I diligence AI companies from the terminal, not the deck
The deck tells me what the founder wants me to believe. The product, the repo, and the logs tell me what is actually true.
A founder sent me a pre-seed deck on a Tuesday. Fourteen slides, clean, a tidy hockey stick, the usual benchmark table on slide nine. By Wednesday afternoon I had spun up their product, put it to work inside my own daily workflow, and seen enough to know the deck was describing a different company than the one I was looking at. Not a dishonest founder. Just the gap that always exists between the pitch and the thing.
I wrote them a term sheet anyway. The reason I wrote it had almost nothing to do with the deck.

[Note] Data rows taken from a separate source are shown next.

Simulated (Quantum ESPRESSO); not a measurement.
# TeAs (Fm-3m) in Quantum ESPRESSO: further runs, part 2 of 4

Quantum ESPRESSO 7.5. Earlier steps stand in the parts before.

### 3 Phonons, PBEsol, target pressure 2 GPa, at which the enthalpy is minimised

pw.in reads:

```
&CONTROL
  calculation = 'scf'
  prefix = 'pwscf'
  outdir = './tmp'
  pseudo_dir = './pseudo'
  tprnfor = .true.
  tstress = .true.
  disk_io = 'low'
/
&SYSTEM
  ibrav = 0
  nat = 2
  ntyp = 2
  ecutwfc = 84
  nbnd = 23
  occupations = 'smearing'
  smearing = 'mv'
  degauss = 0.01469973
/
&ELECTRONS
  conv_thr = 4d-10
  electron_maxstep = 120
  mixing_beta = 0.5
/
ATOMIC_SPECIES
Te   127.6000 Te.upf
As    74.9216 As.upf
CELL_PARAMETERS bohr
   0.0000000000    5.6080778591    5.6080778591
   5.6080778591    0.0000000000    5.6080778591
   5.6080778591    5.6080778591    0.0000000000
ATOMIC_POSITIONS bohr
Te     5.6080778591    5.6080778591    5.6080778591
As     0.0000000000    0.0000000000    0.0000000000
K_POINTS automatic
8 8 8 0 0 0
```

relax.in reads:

I do most of my early-stage diligence from a terminal now. Not from the data room, not from the deck, not from the warm intro chain. I sign up for the product like a customer, I run the thing against my own daily work, and I read whatever is public: the code, the changelogs, the docs, the logs it shows me. The deck tells me what the founder wants me to believe. The product, the repo, and the logs tell me what is actually true. For an AI company at pre-seed, those two stories diverge more than in any category I have ever invested in, and the divergence is the signal.
Here is the process, because people keep asking how a check-writer ends up with a command line open.
Why the deck stopped being enough
A deck was a reasonable proxy when building a product was slow. If a team had a working demo and six months of traction, that demo cost real engineering, and the deck was a fair summary of hard-won progress. You could read the slides and trust that the underlying work existed.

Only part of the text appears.